Simple Change Cuts Mercado Libre Compute Costs 31% Without Hurting Performance
One way that companies using Amazon Web Services (AWS) can reduce their spending is by taking advantage of Amazon Elastic Compute Cloud (EC2) Spot Instances, which offer unused AWS compute capacity at a significantly lower cost than other Amazon EC2 instance types. This was the possibility that led Mercado Libre—an e-commerce platform with 211 million registered users throughout 18 Latin American countries—to look at the possibility of incorporating Amazon EC2 Spot Instances into its hybrid architecture.

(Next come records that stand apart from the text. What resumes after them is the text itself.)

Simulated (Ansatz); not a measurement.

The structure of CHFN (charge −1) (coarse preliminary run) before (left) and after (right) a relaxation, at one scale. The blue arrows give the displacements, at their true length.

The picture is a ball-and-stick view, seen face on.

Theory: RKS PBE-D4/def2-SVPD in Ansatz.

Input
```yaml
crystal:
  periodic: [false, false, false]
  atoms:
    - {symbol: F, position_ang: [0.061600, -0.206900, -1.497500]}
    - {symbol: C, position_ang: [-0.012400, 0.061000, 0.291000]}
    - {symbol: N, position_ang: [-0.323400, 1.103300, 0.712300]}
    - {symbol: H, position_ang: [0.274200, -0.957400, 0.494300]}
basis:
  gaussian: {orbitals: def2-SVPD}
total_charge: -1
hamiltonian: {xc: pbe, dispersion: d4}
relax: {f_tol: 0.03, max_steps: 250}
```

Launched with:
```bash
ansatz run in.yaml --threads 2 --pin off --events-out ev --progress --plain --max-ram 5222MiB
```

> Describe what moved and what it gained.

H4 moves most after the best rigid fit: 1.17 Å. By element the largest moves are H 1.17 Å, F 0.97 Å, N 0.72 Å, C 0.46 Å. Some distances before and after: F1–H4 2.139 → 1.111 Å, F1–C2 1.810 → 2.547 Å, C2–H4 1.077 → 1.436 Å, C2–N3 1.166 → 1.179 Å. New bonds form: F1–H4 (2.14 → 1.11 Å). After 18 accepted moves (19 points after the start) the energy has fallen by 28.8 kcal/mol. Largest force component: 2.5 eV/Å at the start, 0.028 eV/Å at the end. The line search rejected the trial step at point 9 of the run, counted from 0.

The result: 20 percent in savings the first month, with no impact on developer experience or business trajectory.
“In the first month, we saved 20 percent by moving to Amazon EC2 Spot Instances.”
– Gabriel Eisbruch, Senior Manager of Architecture, Infrastructure, and DBA Teams, Mercado Libre
About Mercado Libre
AWS Services Used
About Mercado Libre
Mercado Libre, an e-commerce platform in Latin America, serves more than 200 million users in 18 countries. The platform enables its users to buy and sell products through auctions or at fixed prices, make secure payments, and access credit.
- Saved 20% in first month
- Saving 31% monthly
- Shifted 30% of Reserved and On-Demand Instances to Spot Instances in one week
- Saved 20% in first month
AWS Services Used
Enabling Sustainable Growth
Mercado Libre was looking for ways to cut the cost of its Amazon EC2 fleet without affecting development and deployment. The company was running its service layer and microservices on AWS—underneath about 3,000 applications— and the resulting speed and agility had contributed to some remarkable successes.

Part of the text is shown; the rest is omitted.